Friday, Mar. 20, 1964
How to Sell Broccoli
She picks up a rolling pin that could only have been made from a sequoia and crunches it down on a slab of cold butter. She lifts up a cleaver and amputates the outer wings of a goose, with a couple of chops that sound like cannon fire. She pops a chestnut into her mouth to see if it is done. She smiles and says between swallows, "Welcome to The French Chef. I'm Julia Child."
On educational TV in 13 cities, including Boston, New York, Washington and San Francisco, Julia Child, 51, is re-educating the misguided masses who think that French cooking is all ruffles and truffles and dazzling confectionary architecture beyond the tactile comprehension of the ordinary citizen who buys her staples at the A. & P. Her message is that French cooking, by and large, is merely the best, simplest, and most satisfying way ever devised in the Western world to handle basic food materials.

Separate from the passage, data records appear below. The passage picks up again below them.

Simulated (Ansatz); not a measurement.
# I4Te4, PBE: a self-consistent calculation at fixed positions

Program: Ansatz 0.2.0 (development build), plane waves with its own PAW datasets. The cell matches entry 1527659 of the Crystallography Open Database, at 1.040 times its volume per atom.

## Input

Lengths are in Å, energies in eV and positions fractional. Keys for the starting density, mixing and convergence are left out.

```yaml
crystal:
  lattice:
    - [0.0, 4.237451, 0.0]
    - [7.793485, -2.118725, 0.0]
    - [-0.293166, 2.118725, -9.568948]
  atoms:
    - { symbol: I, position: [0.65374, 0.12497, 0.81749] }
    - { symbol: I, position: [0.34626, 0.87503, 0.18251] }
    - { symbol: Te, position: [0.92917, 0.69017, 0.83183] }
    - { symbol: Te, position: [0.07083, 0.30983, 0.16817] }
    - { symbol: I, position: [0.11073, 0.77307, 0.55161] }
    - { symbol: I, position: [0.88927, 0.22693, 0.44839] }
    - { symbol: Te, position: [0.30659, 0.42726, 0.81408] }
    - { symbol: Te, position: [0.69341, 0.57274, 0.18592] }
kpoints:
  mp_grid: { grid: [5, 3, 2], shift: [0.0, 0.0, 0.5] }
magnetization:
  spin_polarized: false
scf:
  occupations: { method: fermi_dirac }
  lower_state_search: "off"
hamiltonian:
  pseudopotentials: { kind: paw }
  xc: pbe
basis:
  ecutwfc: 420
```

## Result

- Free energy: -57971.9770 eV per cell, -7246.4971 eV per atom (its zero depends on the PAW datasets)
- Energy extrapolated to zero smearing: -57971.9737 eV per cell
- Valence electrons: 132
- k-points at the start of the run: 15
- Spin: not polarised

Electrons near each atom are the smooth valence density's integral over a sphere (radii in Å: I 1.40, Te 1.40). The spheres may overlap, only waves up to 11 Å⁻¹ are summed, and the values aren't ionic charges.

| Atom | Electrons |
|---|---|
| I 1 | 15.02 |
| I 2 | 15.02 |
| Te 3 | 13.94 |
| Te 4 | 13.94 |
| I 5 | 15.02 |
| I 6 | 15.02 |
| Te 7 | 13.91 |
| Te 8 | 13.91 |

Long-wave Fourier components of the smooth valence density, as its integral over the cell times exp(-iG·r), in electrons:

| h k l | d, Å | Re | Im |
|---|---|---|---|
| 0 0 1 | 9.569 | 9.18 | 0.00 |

Prunes & Poisson. Julia Child learned her own lesson relatively late in life. Born in California, she went to Smith and did not know a choucroute garnie from a pate en croute until she began living in Paris in 1948, where her husband was attached to the U.S. Embassy. Having no children and little to do, Mrs. Child began to study the cuisine of France under a chef who once worked with Auguste Escoffier. Soon she had established her own cooking school--Ecole des Trois Gourmandes--with two French women as partners, who still run it. After twelve years of preparation, the three of them published in 1961 a cookbook called Mastering the Art of French Cooking.
To amateur cooks, having Julia Child on TV is as rewarding as it would be, say, to amateur painters to have Andrew Wyeth giving a weekly drill in sketching. She delivers her points with a kind of muddleheaded nonchalance that invites others to feel that if she can do it, anybody can. As she putters over items like roast goose with a stuffing of pate-filled prunes or a simple mousseline de poisson a la marechale, she mutters archaically about the "icebox," refers to the ventral area of the bird as its "chest," advises using "a few good whaps of pepper." She even says "eek" on occasion, when things go wrong; but nothing really troubles her. If a filling drools out onto a baking sheet or artichoke leaves uncooperatively start to flop out of shape, she just scoops and shoves until natural perfection is unnaturally assembled. Voila!
Misfires on the Floor. Mrs. Child now lives in Cambridge, Mass., and her TV program is taped in the display kitchen of a local electric company, where she puts in about 19 hours of preparation for each half-hour show. If she is going to flute a mushroom on the air, she has to flute one in rehearsal too. For dishes that take time, she cooks to various stages beforehand, so that she can compress an entire process of, say, four hours, into 30 minutes. By the end of a show about the preparation of one duck, for example, there will be a duck in the oven, another freshly stuffed on the counter, a stand-by duck in the ice box, and perhaps a misfired duck on the floor.
She provokes a rating more accurate than Nielsen ever measured: after a Julia Child program, there is always a run on local stores. If broccoli is her subject, broccoli is immediately sold out for 200 miles around.
Meanwhile, back in the studio kitchen, Mrs. Child, her husband, the cameramen, the director, crew and two volunteer dishwashers sit down to eat the subject matter. Is she overweight? No, magically, she is slender as a scallion.